Fast ein bisschen Frühling (A Touch of Spring)

Residenz Verlag, January 2002. 176 pp.
ISBN 3-7017-1286-7

In the ice-cold winter of 1933 two unemployed youths, Kurt Sandweg and Waldemar Velte, leave their home town of Wuppertal to escape the newly arrived Nazis and seek exotic adventure. To raise cash they rob a bank, accidentally kill the manager, and land up in no more romantic a spot than the equally ice-cold Swiss city of Basle. Here follow further bank robberies, brutal murders, and, ultimately, their deaths, after a girl they have taken up with, Dorly Schupp, who works in the music section of a large department store, discovers their identity and shops them to the police.

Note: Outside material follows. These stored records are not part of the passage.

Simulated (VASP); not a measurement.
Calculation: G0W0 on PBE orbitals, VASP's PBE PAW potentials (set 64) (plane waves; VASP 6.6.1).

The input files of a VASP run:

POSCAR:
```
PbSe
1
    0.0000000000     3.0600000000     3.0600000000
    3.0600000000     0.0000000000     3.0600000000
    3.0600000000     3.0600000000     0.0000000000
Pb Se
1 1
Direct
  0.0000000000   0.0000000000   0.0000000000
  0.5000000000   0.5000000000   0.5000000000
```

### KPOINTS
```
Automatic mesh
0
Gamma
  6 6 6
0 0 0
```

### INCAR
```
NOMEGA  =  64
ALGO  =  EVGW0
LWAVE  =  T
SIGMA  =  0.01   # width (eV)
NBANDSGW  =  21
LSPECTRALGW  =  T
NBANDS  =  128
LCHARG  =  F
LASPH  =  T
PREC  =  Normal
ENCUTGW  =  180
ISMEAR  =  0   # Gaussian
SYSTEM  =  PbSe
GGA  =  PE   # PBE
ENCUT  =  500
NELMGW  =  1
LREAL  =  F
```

At its most superficial level, this is a wonderful yarn, with echoes of Bonnie and Clyde but very far from a predictable remake. It is extremely well written and brilliant in its subtle restraint, and, within its short compass, an endless mine of historical detail into life in South Germany and Switzerland in the 1930s - the unemployment, the political discontent, and, not the least fascinating, the changes undergone in the traditional Swiss social fabric.

In fact, the author's Swiss grandparents were among those concerned. Marie, his grandmother, worked in the same department store, Globus, as Dorly, walked arm-in-arm with Kurt on their evening promenades, was captivated by his charm and sympathetic way with women yet, once the pair were unmasked, knew that she must marry that dull stick the author's grandfather, if only to save her reputation.

The book will work extremely well for English-speaking readers. The bleak rituals of Nazism, the manner in which it managed to permeate the recesses of Swiss as well as German society, are fascinating on any level and all the more effective for being portrayed without preaching. Some strange things, moreover, are now reported to have occurred since the book's original publication in German - but that is another story. Quite enough to go on with here.